NLP Project
Online sexism has become a significant challenge. Today, sexist content may be found and evaluated at scale using automated technologies, but most of these tools just classify information into broad categories without providing any extra information. This project supports the development of more accurate and comprehensible English-language sexism detection models by providing fine-grained classifications for sexist content.
The project contains three hierarchical subtasks:
TASK A - Binary Sexism Detection: A two-class (or binary) classification where systems have to predict whether a post is sexist or not sexist. We used “DistilBert-Uncased” for the classification task. Obtained F1-score of 0.6567 and Accuracy_score of 0.85.
TASK B - Category of Sexism: For posts which are sexist, a four-class classification where systems have to predict one of four categories: (1) threats, (2) derogation, (3) animosity, (4) prejudiced discussion. Used the RoBERTa base model. Obtained F1-score of 0.5846 and Accuracy_score of 0.5906.

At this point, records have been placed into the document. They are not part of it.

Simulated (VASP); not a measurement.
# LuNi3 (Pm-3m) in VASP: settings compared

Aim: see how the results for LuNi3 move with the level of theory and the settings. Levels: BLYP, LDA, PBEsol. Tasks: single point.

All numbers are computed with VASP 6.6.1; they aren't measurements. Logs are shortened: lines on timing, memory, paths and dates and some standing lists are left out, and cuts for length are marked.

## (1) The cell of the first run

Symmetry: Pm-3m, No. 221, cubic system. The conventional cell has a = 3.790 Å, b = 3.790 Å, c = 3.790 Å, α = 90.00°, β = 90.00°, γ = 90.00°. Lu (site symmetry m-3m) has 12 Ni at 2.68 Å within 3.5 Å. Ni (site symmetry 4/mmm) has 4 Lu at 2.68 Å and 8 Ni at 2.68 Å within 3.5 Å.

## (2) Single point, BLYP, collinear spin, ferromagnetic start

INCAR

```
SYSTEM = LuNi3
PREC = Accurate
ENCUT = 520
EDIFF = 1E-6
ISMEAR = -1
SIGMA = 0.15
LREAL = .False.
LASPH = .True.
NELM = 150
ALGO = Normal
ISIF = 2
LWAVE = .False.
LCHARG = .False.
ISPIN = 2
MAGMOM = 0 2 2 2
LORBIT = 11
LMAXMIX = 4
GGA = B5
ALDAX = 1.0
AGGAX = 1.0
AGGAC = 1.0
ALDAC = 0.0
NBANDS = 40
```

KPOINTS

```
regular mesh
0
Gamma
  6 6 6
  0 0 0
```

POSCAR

TASK C - Fine-grained Vector of Sexism: For posts which are sexist, an 11-class classification where systems have to predict one of 11 fine-grained vectors. We now classify each of the 4 categories of sexism into their respective subcategories. Used the RoBERTa base model. Obtained F1-score of 0.7363 and Accuracy_score of 0.8181.
The dataset has 4 columns, the text, it’s label_sexist, the label_category and the label_vector.